Kerouac had distinctly ambivalent feelings about being the “avatar,” “father” or “king” of the beats. Towards the end of his life he denounced the youth culture which following his example had gone on and off the road, and under other labels such as “hippies” and “yippies” advocated opting out of the American dream and started regarding the United States of America as an imperialist force of evil. Kerouac remained a patriot and a political conservative to the end (his off-beat response to the counterculture illustrates this: “I’m a bippie in the middle” was the subtitle of his last article). He revised many of his youthful religious beliefs, denouncing Buddhism and Spenglerianism, and particularly distanced himself from drug-induced Oriental spiritualism à la Timothy Leary.
In a letter dated September 18, 1965, he writes:
This is not a second-religiousness generation but the very opposite, granted, maybe, yes, our vision of the hitch-hiking Negro saint WAS but that only lasted till 1949 or so… the 1950s began a new sinisterness in America, and now the “Soaring Sixties” is just really a soaring hysteria. 
Thus his notion of Beat as a Spenglerian second coming has ended in the bitter disappointment of a millennial believer whose apocalypse never arrived.

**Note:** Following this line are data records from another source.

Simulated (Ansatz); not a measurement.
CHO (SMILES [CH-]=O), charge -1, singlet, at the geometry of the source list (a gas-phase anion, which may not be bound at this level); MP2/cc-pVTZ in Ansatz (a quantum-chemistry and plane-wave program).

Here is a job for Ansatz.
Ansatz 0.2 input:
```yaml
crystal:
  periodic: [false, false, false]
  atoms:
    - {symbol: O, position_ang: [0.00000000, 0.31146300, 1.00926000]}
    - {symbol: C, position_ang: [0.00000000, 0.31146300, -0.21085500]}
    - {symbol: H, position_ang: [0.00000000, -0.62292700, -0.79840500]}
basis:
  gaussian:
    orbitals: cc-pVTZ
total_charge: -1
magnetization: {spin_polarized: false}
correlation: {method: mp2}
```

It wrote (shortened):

Kerouac went completely off-beat in the “Soaring Sixties,” denying all political and collectivist implications of the term “beat.” In a TV interview with William Buckley Kerouac denounced what he saw as Leftist co-optations of the label “beat,” again reverting to individualism and Catholicism as his ethos: “Being a Catholic, I believe in order, tenderness and piety.” 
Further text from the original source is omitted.